Airline Corporate Social Responsibility (CSR) Reporting For The Eco-conscious Travelers
In just over a century, commercial aviation has become the fastest, safest, and most far-reaching mode of transportation in the world. According the Air Transport Action Group, a not-for-profit association that represents various sectors in the airport industry, over 3.5 billion people flew on the world’s airlines. As the global demand for air travel continues to grow, it is imperative that airlines address the significant impact of their operations on the environment. These impacts range from CO2 emissions to waste management and pollution in water bodies. In 2015, approximately 781 million tonnes of CO2 were produced by flights worldwide.
The good news is that airlines are cognizant of their environmental footprints and are taking proactive measures to enhance corporate sustainability. One such measure is to disclose historical track records along with current initiatives that make the operations “greener.” Furthermore, the reports allow environmentally conscious travelers to scrutinize the carriers’ policies and in turn reward the airlines with the best practices. Although almost all of the major carriers publish some form of corporate sustainability report, there remains some industry-wide deficiencies.
The lack of reporting standards makes it difficult to compare one airline to another. When it comes to environmental reporting, airlines’ reports contain great variation. However, there are non-profit organizations that are making a push for standardized sustainability reporting like the GRI Standards and the Sustainability Accounting Standards Board (SASB). JetBlue, a New York-based carrier, signed on to the SASB initiative in its 2016 annual report. Increased participation in the SASB from major airlines will likely result in greater transparency of airlines’ environmental impacts and more meaningful comparison.

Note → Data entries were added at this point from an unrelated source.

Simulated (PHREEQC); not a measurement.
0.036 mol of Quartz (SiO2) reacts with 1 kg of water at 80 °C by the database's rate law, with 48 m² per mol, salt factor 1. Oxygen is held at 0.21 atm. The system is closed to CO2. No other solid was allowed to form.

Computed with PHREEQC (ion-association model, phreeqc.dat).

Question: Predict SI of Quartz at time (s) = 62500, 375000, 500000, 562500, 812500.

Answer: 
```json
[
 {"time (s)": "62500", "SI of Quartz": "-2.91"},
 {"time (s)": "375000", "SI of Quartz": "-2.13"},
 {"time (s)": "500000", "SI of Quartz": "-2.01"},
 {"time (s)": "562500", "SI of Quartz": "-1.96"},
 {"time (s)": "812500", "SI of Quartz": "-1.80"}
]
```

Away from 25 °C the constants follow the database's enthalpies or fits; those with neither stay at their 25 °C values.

Another potential improvement is the alignment of CSRs with overall corporate financial goals. According to the PWC report, many of the largest airlines publish a stand-alone CSR report separate from the annual financial report. However, the airline executives’ business decisions oftentimes have tremendous impact on the environment. For example, the newer aircrafts all incorporate the latest technologies to decrease fuel burns and lessen harmful emissions into the atmosphere. On the one hand, airlines can shave off significant fuel costs by upgrading their fleets. On the other hand, a large capital expenditure is required to purchase such aircrafts. Small body planes like the Boeing 737 have a unit cost of approximately $60 million, whereas wide body aircrafts like the Boeing 777 entail over a $300 million price tag. As a result, many international airlines have been slow to replace their fleets and make upgrades that have a lesser impact on the environment. Delta, Air Canada, and United currently have the oldest average planes at 17, 14.2, and 14.1 years old, respectively. By combining non-financial CSR data with the numerical metrics in one report, an airline can offer eco-conscious travelers more clarity into their operations.
Overall, airlines have made great progress in their environmental efforts and related disclosure, but there is still improvement to be made. As the number of air travelers grow, the corresponding increase in environmental impacts place even greater burdens on airline corporate leaders to invest in CSR initiatives. At the same time, eco-conscious consumers can utilize the CSR reports to evaluate each carrier’s progress and reward the most environmentally progressive airlines with their patronage.